Intel targets smaller users

Latest board release expected to open up new channel opportunities

Chip giant, Intel, has debut a low-cost, integrated desktop motherboard for sub-entry PC markets at the Asia-Pacific Intel Solutions Summit (ISS) 2007. It is likely to see action in Australia.

Defining sub-entry as PCs (not including the monitor, keyboard or accessories) available for $US299 or less, marketing director of the channel desktop platform group, Chris Tobias, said the new D201GLY would underpin its PC efforts in developing and mature nations alike.

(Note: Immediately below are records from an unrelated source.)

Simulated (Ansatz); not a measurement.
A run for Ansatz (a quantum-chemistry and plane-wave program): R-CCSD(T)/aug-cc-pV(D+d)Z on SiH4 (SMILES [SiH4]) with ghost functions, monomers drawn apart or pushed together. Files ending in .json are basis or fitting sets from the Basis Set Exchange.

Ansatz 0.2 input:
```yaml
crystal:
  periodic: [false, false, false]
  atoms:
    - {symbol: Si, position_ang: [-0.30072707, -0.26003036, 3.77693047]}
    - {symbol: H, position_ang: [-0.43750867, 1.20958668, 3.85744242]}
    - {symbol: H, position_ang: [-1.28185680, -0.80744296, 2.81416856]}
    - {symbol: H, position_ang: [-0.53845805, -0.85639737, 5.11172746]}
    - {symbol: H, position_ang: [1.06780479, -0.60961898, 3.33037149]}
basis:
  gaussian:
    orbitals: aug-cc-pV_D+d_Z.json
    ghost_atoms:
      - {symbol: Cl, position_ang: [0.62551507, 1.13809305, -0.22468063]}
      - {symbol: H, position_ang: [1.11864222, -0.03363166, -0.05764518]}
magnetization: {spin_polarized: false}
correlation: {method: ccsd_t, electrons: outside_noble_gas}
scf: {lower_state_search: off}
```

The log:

"The board is great for developing markets, but just the same, it will be used to build PCs for disadvantaged schools in the US and probably the Australian outback," he said. "We also anticipate a buzz around people using it in embedded systems or for a second or third PC in the home environment - perhaps for a younger child."

The D201GLY fuses a Celeron 215 processor to a motherboard measuring less than 7-inch by 7-inch. Tobias displayed one to the media at ISS alongside a standard lead pencil to show its true length. Resellers will have their first crack at selling the units from May 21.

Acknowledging that some box builders have been able to build low-cost machines in the past due to price cuts or end-of-life hardware, Tobias argued the D201GLY represented a completely different proposition for the channel.

"In the past, people could build cheap machines for customers when someone found some old processors behind a box," he said. "But here we have an ongoing product line, so if you're trying to fit out a school, for example, you will be able to build all the machines to the same spec, and maintain them identically."

Rob Irwin is attending the Intel Solutions Summit as a guest of Intel.